This post was written by Eliza Collins, a guest writer specializing in personal finance topics like savings, debt relief as well as credit score improvement. You can read more of her articles at the debt settlement blog.

Article comments

Maggie@SquarePennies says:

Good post! It’s a mark of a mature person (at any age) if they live in the real world instead of these fantasies. The earlier they learn it the better!

young says:

@Maggie- Definitely! Thanks for reading 🙂

Part of the problem is that teens are not taught how to handle their money properly by their parents (in general) or by the school system. Yet they also have mistaken notions about the kind of lifestyle they can live versus what they want to live. I’d suggest “The Millionaire Next Door” as a tool to use to try to change their perception of what it actually means to be “well off” and the personal discipline required to reach that status.

young says:

@Dividends for the Long Run- Very true- I think it should be implemented into the school system asap, as a mandatory subject. It’s so important and I think educating our young is a way to prevent what happened in 2009 (and now).

Kris says:

I guess this doesn’t really apply to teenages, but to young adults,

How about the myth that 7$/hour is a lot of money (when you don’t have to pay for housing, transportation, clothing, cell phones etc.) Once kids turn 18, they should either be in school, or paying a share of rent/cell phone/food etc.

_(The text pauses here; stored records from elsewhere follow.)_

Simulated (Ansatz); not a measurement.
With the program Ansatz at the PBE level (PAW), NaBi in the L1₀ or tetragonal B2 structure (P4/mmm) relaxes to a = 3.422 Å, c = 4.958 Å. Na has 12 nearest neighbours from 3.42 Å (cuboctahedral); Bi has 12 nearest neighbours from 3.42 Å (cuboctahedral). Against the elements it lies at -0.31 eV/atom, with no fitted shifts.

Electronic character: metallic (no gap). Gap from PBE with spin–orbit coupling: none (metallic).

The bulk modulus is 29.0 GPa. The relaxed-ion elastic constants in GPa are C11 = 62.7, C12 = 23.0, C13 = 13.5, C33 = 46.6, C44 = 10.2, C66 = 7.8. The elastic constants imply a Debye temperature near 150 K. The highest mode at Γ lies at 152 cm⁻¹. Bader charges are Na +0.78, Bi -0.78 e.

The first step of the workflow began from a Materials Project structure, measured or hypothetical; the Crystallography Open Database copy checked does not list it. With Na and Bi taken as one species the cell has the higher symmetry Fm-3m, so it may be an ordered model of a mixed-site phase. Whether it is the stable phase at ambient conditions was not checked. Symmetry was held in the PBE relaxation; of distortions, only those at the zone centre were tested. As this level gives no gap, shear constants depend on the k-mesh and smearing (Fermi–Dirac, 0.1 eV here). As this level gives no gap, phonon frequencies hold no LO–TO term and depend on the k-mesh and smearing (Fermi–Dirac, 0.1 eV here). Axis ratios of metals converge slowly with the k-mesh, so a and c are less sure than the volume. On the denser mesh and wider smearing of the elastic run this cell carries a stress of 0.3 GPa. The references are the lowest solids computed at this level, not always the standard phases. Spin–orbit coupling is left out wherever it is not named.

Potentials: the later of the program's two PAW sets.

Artificially inflating their lifestyle by paying for basic necessities just sets them up for failure. I’ve had relatives go from minimum wage to 50k/year accounting jobs and go into debt because they thought their spending money would go up when they got a ‘real’ job and move out, I also have a cousin who isn’t moving out because it would take a huge salary to have the lifestyle he has now living at home, and being able to have 100% of his income (1500$/month) go towards discretional spending…

and ever heard a 25 year old complain that his parents are actually going to cut him off their cell phone family plan… and it’s going to cost him a fortune to have all the bells and whistles it had?

young says:

@Kris- I totally totally agree. It’s embarassing, I don’t know how 25 year olds have any dignity when their parents are still paying for their cell phone plans? I think the term we would call this is enabling! Parents are enabling their children by paying for basic necessities despite having their children work.

I think it is sad that kids don’t know where money comes from. It is the parents fault for sure on that one. I understand if they are little and have a mixed idea on it — but teenagers, come on. I never once thought my “mom would pay for it.” I grew up in a poor household and if I wanted something I had to save my pennies for it. My kids will know that money doesn’t grow on trees–and even if I have it to give to them, I will make them earn it before just handing one of them a credit card.

Great post!

This definitely takes me back to my teenage days.

I remember getting $5 a week from my parents for “allowance” but usually this money was made in a bi-annual payment straight into my bank account. Same with any cash gifts from relatives throughout the year.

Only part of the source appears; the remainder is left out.